Generally speaking, in the following case, window procedure will receive a
`MSG_PAINT` message:
- When the user moves or shows a window, MiniGUI sends `MSG_PAINT` message to
the previously hidden window.
- When the program uses `InvalidateRect` function to update the invalid region
of the window, a `MSG_PAINT` message will be generated;
- The program calls `UpdateWindow` function to redraw the window;
- The dialog box or message box over a window is destroyed;
- Pull down or popup menu is disappeared.

In some cases, MiniGUI saves some overlaid displaying area, and recovers them
when necessary, for example the mouse cursor moving.

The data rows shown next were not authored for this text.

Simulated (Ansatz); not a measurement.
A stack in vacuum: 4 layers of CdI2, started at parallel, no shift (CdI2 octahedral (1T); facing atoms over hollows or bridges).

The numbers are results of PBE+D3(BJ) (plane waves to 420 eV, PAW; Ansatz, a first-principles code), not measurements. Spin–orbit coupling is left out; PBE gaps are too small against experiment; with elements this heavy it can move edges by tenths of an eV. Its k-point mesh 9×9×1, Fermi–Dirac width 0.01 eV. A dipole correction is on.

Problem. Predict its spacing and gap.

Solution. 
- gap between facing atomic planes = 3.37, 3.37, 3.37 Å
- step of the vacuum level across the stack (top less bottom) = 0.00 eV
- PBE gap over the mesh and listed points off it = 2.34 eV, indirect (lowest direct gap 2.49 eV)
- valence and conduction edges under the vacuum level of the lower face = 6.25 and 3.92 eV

In usual cases, the window procedure function needs only to update a part of 
the client area. For example, a dialog box overlays only a part of the client
area of a window; when the dialog box destroyed, redrawing of the part of the
client area previously overlaid by the dialog box is needed. The part of the
client area needed to be repainted called “invalid region”.

MiniGUI gets the client area device context through `GetClientDC` in 
`BeginPaint` function, and then selects the current invalid region of the 
window to be the clipping region of the window. While `EndPaint` function 
clears the invalid region of the window, and release the device context.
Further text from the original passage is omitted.